A search engine from the creators of online encyclopaedia Wikipedia will be
made available to the public next week.
After months of talk, plus just a few weeks of invitation-only testing,
Search
Wikia will debut on Monday, 7 January.
Wikipedia co-founder Jimmy Wales said his goal with Wikia is to let
volunteers improve search technology collectively; the way
Wikipedia
lets anyone add or change entries. This means anyone will be allowed to
contribute to how pages are ranked and to edit search results.
It is hoped that eventually Search Wikia will rival other search companies by
making the way in which search results are arrived at more "transparent". Wales
said his goal is to reduce "the sort of bottleneck of two or three firms really
controlling the flow of search traffic".
However, this is unlikely to happen soon. There will be bugs and glitches to
overcome, which is one reason the service has been launched to the public so
soon.
In an email sent to the Search Wikia mailing list on 24 December 2007, Wales
said he aims to make the initial version of the search tool available in alpha
form, enabling users "to complain about what is broken."
There is also the matter of staying ahead of less scrupulous companies and
spammers who try to artifically rank search results. In addition is the issue
concerning the number of pages Search Wikia will initially have indexed.

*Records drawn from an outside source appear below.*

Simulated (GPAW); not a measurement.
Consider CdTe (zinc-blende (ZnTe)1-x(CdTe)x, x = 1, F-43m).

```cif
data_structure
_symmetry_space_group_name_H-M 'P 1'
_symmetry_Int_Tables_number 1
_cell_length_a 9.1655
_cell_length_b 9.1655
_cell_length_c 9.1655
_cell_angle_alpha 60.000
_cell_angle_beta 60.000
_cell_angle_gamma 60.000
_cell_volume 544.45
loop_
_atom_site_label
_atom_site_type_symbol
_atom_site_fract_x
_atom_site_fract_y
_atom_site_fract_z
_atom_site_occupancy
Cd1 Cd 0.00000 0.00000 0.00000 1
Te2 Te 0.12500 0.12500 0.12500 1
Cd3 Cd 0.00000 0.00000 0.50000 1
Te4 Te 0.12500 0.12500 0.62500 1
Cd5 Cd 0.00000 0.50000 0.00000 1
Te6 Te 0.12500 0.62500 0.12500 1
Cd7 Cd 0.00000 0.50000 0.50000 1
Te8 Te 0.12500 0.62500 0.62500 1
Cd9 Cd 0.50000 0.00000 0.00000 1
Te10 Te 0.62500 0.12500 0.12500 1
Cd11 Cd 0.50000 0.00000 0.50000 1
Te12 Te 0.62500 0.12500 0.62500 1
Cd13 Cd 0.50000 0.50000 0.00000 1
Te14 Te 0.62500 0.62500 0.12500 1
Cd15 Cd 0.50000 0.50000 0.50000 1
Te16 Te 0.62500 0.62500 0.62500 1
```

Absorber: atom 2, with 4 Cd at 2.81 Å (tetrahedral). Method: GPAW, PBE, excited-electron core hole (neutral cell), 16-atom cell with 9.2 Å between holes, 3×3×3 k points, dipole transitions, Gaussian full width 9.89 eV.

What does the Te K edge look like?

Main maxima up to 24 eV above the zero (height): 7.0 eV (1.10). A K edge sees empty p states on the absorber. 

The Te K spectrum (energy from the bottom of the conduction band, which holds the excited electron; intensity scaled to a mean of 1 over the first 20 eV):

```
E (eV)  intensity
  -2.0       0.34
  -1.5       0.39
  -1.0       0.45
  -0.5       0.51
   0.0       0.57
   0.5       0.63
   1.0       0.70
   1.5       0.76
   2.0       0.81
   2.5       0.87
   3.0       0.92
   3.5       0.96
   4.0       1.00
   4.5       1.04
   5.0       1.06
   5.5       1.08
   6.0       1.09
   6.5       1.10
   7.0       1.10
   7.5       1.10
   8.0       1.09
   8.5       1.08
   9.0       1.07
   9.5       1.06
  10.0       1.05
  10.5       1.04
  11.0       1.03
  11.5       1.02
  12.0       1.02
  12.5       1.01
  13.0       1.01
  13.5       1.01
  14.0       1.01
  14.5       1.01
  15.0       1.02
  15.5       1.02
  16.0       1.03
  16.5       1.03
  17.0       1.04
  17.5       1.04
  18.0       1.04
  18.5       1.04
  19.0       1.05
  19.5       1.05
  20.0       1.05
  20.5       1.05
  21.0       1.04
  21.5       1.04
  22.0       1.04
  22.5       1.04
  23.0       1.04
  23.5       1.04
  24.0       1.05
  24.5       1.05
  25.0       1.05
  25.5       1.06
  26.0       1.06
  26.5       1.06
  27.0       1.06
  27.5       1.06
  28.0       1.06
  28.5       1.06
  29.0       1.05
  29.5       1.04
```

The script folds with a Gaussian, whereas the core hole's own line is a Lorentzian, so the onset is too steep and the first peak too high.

Wales said the project would launch with about 50 million to 100 million web
pages indexed; a fraction of the billions available with major search engines
such as Google.
In the meantime, Wikipedia faces its own challenge from Google. The search
engine giant has announced a
project
called knol, that will differ from Wikipedia by identifying who wrote each
article and giving authors a chance to share in Google's advertising revenue.